NEW YORK, May 27: Well-known human rights activist Asma Jehangir has asserted that “the policy of the United States government to control the population of the world through puppet regimes will breed more terrorism and more resentment around the world.”
“It would only silence liberal and balanced views and make heroes of hate preachers on both sides of the globe (north and south),” she said.
Delivering a keynote address to the Amherst College’s class of 2003 at the weekend when she received honorary doctorate of law, she said that “the solution does not lie in conquering each other and in regime change.”
Saying that four wars in the Indo-Pakistan subcontinent had bred a strange kind of “nationalist chauvinism” — akin to what was being seen in the US after the Gulf wars — she felt that such “chauvinism” consequently compromised human rights and individual liberties.
Despite three years of military rule the people of Pakistan had rejected the military regimes despite friends in Washington, Ms Jehangir said.
She posed a query: “are we supporting the government by the people” or the people who profess they know what is good for us.
Saying that the Bush administration had linked human rights and democracy in Pakistan with benign military rule, Ms Jehangir nevertheless noted that civil society in Pakistan had clipped the hands of the rulers.
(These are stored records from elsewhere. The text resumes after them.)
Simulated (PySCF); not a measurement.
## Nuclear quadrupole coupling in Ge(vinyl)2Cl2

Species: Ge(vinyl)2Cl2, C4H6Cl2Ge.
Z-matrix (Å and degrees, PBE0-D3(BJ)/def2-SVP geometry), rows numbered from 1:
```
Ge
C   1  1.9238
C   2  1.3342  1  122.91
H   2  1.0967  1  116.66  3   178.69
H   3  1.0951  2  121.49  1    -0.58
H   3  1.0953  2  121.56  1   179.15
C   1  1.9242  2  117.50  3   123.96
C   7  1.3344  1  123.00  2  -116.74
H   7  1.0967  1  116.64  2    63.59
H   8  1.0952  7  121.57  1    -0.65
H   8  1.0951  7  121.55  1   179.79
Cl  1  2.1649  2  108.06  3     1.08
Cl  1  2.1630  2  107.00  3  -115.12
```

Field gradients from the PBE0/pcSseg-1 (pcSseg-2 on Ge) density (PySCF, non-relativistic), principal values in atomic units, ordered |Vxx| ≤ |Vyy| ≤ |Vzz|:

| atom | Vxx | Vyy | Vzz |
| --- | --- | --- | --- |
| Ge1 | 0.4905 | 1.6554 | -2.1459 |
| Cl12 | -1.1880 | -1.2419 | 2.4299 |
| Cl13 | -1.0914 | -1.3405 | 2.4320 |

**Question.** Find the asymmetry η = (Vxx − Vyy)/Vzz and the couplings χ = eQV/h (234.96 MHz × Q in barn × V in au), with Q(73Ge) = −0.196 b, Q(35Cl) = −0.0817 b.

She was of the opinion that democracy in India had aged and the present Bharatia Janata Party government was guilty of innumerable human rights abuses. “In India democracy needs rejuvenation,” she underscored.
Ms Jehangir, who is also United Nations special rapporteur for extrajudicial killings, expressed hope in the good sense of people the world over, noting that hundreds and thousands of people came out in the streets to say “no to war” and “no to terrorism.”